After selection of best classifiers’ parameters (and kernel function parameters for the SVM classifier) authors performed data classification using the obtained parameters set. Similarly to parameter optimization, 5–fold cross validation was used, but the classification with 100 different random divisions was performed, not only the single one. The whole classification process was the same that it was in the case of parameters optimization – the difference is that research results were averaged over all these 100 divisions, and that value was recorded as a final classification accuracy.

5.3 Research Parts – Two Experiments

Authors performed two main parts of the research and recognition accuracy evaluation.

The first experiment concerns analysis how tested classifiers deal with gesture classification problem. Evaluation of all four classifiers in two cases was performed: with and without the normalization. Additionally, for SVM classifier, five kernel functions were tested independently. Such research gave a large number of results, and they are summarized and presented in Sect. 6.

For the latter, a Singular Value Decomposition was used to find the minimal number of features that give satisfying gesture classification results in order to obtain a compromise between the accuracy and computation time. To achieve this, gesture classification accuracy with the increase of number of dimensions was compared. In addition, best results using full data representation to feature data representation were compared, in order to check if new way of expressing data does not cause the severe drop of the classification accuracy.

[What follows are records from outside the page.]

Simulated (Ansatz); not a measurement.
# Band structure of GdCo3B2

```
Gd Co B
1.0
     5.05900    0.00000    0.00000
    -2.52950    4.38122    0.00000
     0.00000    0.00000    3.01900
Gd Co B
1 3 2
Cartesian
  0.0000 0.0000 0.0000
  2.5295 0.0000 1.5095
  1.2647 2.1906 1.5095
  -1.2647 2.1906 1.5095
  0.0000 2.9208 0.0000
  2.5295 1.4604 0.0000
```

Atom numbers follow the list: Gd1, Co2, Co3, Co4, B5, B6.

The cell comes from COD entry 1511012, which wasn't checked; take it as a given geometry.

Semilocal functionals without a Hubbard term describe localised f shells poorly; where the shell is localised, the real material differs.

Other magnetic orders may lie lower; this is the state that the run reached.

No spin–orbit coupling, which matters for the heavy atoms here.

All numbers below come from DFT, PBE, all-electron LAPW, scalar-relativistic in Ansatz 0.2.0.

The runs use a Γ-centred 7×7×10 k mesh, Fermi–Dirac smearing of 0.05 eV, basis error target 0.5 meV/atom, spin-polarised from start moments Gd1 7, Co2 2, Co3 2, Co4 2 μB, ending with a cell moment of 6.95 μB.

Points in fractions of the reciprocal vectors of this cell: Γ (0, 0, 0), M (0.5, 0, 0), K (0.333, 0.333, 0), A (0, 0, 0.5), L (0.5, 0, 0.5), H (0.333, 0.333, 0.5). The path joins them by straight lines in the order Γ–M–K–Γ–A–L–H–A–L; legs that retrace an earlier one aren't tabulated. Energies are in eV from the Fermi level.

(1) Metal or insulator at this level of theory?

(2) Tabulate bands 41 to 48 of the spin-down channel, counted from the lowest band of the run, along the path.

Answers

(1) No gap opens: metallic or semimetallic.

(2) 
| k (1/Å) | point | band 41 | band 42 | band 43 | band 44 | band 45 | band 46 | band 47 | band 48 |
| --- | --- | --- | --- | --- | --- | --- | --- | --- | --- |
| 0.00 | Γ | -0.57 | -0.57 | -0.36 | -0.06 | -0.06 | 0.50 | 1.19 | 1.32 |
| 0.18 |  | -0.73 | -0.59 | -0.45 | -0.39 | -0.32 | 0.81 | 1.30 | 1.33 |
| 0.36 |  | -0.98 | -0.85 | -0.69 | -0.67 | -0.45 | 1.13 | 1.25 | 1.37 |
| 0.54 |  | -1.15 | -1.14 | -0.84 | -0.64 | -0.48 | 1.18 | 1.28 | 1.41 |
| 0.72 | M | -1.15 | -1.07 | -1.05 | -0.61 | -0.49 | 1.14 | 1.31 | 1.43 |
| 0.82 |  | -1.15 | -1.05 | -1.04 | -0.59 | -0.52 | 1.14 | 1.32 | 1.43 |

One of the main purpose of second experiment was to check how many features are enough to achieve satisfactory classification accuracy. To accomplish this, dimensionality of data set was reduced, so that each example with 49 features was reduced iteratively into 48 new data sets that consisted from 1 to 48 features. Each of these data sets was tested using method described above. This allowed us to judge how an addition of a single dimension to a data set affects the classification accuracy.

All the results obtained are presented and discussed in Sect. 6.

6 Results and Discussion

6.1 First Experiment

First experiment was performed using relative data representation. For each classifier one configuration was selected that achieved best results based on recognition accuracy comparison, and then these were compared with other classifiers’ best configurations. Summarized results are presented in Table 3.

Table 3. Results of measurements obtained using selected classifiers

On the basis of these observations, authors conclude that for the given problem of classification of gestures the best results are obtained using the SVM classifier. SVM performed best in the shortest possible time and was characterized by a low diversity of the results achieved in subsequent repetitions.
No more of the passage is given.